Matthew 14:28-31 NIV

This passage illustrates the believer's situation exactly. Just like walking on water, resisting sin is impossible – without the help of God. But we do have the help of God to resist sin; we have the Spirit of God indwelling us. Peter exited the boat just as we ought to exit our predisposition to sin. But the Lord did not take away his free will. When Peter experienced the pressure of the waves and wind, he CHOSE to believe what he saw – and to fear it – instead of believing what he knew to be true by faith, namely, that our Lord is all-powerful, loved him, and was not going to let him sink. What was Peter's problem? He chose to believe his eyes and ears and feelings and not the truth. That is why our Lord reproves him with these words: "You of little faith . . . why did you doubt?" Likewise, if we doubt the Spirit's ability to help us, that doubt is a lack of faith and a decision NOT to believe. We will thus fail. If when under pressure we imagine that the pressure we are facing is something we are not going to be able to handle, that is just another way of saying to ourselves that the Lord either cannot or will not help us. That is a decision. A decision to doubt and not to trust Him. We will fail. But if instead of letting ourselves get rattled we hold our ground no matter how heavy the shot and shell, no matter how loudly and terrifyingly the enemy is screaming for our blood, calmly mowing them down in complete confidence that God is our Helper, then we honor Him and gain the victory . . . which is only what we are supposed to be doing in the first place.
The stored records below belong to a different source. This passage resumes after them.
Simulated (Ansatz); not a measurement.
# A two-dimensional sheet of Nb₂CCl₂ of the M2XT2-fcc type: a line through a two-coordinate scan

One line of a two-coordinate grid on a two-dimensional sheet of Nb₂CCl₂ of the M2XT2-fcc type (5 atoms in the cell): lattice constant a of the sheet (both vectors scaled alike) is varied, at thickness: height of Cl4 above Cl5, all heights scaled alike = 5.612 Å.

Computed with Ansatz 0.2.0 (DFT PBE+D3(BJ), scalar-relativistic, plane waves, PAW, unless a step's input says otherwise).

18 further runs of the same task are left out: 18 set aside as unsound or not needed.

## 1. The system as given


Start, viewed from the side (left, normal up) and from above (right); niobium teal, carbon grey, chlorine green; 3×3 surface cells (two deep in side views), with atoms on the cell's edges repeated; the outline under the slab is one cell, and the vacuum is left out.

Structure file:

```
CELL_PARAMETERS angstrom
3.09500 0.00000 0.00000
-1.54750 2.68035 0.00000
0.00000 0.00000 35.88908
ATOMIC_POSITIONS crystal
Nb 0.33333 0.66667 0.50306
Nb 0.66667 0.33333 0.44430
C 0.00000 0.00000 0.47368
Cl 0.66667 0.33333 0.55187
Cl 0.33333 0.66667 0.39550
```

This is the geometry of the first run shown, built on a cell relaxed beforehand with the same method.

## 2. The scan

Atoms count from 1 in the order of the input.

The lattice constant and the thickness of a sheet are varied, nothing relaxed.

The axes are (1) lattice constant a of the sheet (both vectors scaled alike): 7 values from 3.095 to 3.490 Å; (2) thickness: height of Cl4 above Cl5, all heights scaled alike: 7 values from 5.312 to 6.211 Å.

Moses said to Joshua, “Choose some of our men and go out to fight the Amalekites. Tomorrow I will stand on top of the hill with the staff of God in my hands.” So Joshua fought the Amalekites as Moses had ordered, and Moses, Aaron and Hur went to the top of the hill. As long as Moses held up his hands, the Israelites were winning, but whenever he lowered his hands, the Amalekites were winning. When Moses’ hands grew tired, they took a stone and put it under him and he sat on it. Aaron and Hur held his hands up—one on one side, one on the other—so that his hands remained steady till sunset. So Joshua overcame the Amalekite army with the sword.
Exodus 17:9-13 NIV

As long as the Israelites rely on God – tangibly illustrated by Moses holding up his hands -- they win; whenever they fail to do so – tangibly illustrated by Moses letting his hands drop – they lose. Likewise, as long as we are reaching out for the Spirit's help, we win; when we fail to do so for whatever reason, doubt, fear, lack of serious commitment, we lose. There is relying on the Spirit and there is not relying on the Spirit. How can we tell the difference? If we are winning, we are doing so; if we are not winning, then we are not doing so. How do we start doing so? First, we have to have faith that He is in us and that He is able to help us and that He is helping us when we rely on Him to do so. As we grow, we will become better over time at discerning His "still, small voice" as He speaks softly to our conscience in the depths of our heart, and we will draw comfort from His words of guidance and encouragement, choosing (one hopes) to follow Him and rely on Him . . . and not give in instead to lust, to doubt, to fear, to guilt, to laziness, to self-indulgence . . . and to all of the other winds and waves of negative emotion stirred up in the sin nature by the world, the flesh and the devil.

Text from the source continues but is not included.